Wall Street cheers HP, Fiorina

Why Hewlett-Packard's new CEO and a commitment to reinventing itself is paying huge dividends.

It didn't take long for Wall Street and Hewlett-Packard Co. analysts to warm up to CEO Carly Fiorina. And why not? HP's commitment to reinventing itself is already paying huge dividends.

It wasn't too long ago that HP (NYSE: HWP) shares were tanking. The fact that the stock slide roughly coincided with Fiorina's appointment as CEO appears to be more coincidence than any evil chauvinistic conspiracy.

Let's take a look at what's happened to HP shares since she took the reins in late September:

HP shares were trading above $110 a share in early September, but the stock started to show weakness when analysts heard whispers that its fourth-quarter earnings and sales would fall short of estimates.

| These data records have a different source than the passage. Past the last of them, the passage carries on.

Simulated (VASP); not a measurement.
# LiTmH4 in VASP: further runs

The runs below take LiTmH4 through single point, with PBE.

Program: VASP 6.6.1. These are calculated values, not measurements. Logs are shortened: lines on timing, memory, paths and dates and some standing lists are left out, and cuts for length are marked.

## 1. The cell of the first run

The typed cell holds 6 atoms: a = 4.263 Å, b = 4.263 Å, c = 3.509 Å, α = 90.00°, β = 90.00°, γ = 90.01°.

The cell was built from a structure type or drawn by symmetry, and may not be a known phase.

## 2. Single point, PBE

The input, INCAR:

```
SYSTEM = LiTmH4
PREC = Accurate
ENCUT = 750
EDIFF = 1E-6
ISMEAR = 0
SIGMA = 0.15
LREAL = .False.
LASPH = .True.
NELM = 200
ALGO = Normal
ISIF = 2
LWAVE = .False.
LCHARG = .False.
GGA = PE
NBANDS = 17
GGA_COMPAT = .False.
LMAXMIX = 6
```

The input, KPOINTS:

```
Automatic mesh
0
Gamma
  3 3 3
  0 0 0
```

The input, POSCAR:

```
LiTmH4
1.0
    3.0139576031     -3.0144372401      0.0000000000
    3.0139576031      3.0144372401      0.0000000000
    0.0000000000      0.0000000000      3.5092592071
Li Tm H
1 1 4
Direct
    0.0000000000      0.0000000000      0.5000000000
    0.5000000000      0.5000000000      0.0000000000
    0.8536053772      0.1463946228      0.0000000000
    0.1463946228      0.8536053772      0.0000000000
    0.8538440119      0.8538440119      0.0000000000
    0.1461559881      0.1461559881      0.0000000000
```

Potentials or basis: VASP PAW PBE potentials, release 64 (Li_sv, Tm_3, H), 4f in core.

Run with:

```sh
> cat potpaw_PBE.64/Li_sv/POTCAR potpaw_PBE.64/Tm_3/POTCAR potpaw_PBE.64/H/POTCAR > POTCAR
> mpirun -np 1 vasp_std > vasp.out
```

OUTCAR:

In early October Fiorina said HP had "a decent shot" at meeting the original First Call Corp. consensus estimate of 98 cents a share in the fourth quarter. She added, however, that it expected total sales growth to be at the low end of the 10 percent to 13 percent range projected by analysts.

Cost cutting and upsides no help
Unfortunately for Fiorina and HP shareholders, HP was unable to make up for the North American sales shortfall through cost cutting and upsides in other business areas. It was also tagged by an earthquake in Taiwan that disrupted PC production for several weeks.

Meanwhile, HP shares tumbled as several analysts cut the stock and lowered their earnings estimates.

Steadily, HP shares started their descent, falling to below $65 a share in late October even though it managed to beat lowered analysts' estimates. In the fourth quarter it earned $760 million, or 75 cents a share, on sales of $11.4 billion.

Analysts had lowered their estimate to 73 cents a share after the profit warning.

Fiorina jinxed?
Fiorina must have felted jinxed. With apologies to Meg Whitman at eBay (Nasdaq: EBAY) and Carol Bartz at Autodesk Inc. (Nasdaq: ADSK), Fiorina is the top female executive in the technology industry, if not the world.

But after the dog days of October, a funny thing happened on the way into the new millennium.

HP shares started to pick up momentum on reports that sales of its low- and high-end servers were on the upswing. While the PC business was still struggling, early indicators pointed to a better-than-expected first-quarter profit.

From November to early February HP shares went on a remarkable run-up, surging 93 percent to a 52-week high of 132 ahead of its first-quarter earnings report.

HP delivered better-than-expected sales and earnings in its first quarter this week, raking in $794 million, or 80 cents a share, on sales of $11.67 billion.

First Call's consensus expected it to earn 77 cents a share in the quarter.

"We delivered excellent results overall, particularly in terms of revenue growth," Fiorina said in a statement. "This progress reaffirms the strategic choices we're making, and we're pleased with the market reaction to our accelerating pace"

Boost from earnings report
Predictably, analysts offered positive comments about the stock following the stellar earnings report.

CS First Boston analyst Michael Kwantinetz raised his 2000 estimate to $3.40 a share from $3.35 and reiterated his "buy" recommendation.

Lehman Brothers analyst George Elling raised his price target to $160 a share from $130 a share and Deutsche Banc Alex Brown analyst Phil Rueppel upgraded the stock to a "strong buy" and set a 12-month price target of $160 a share.

Rueppel said that while the competitive landscape continues to be challenging for HP, he sees a "definite turning point" in the company's attitude and execution level.

Fiorina and her management team deserve a lot of credit for that attitude change, as well as the sharp recovery in the stock price.

Now that we've seen how Fiorina dealt with perhaps the most inauspicious CEO debut in recent memory, it will be interesting to see how she handles a little bit of success.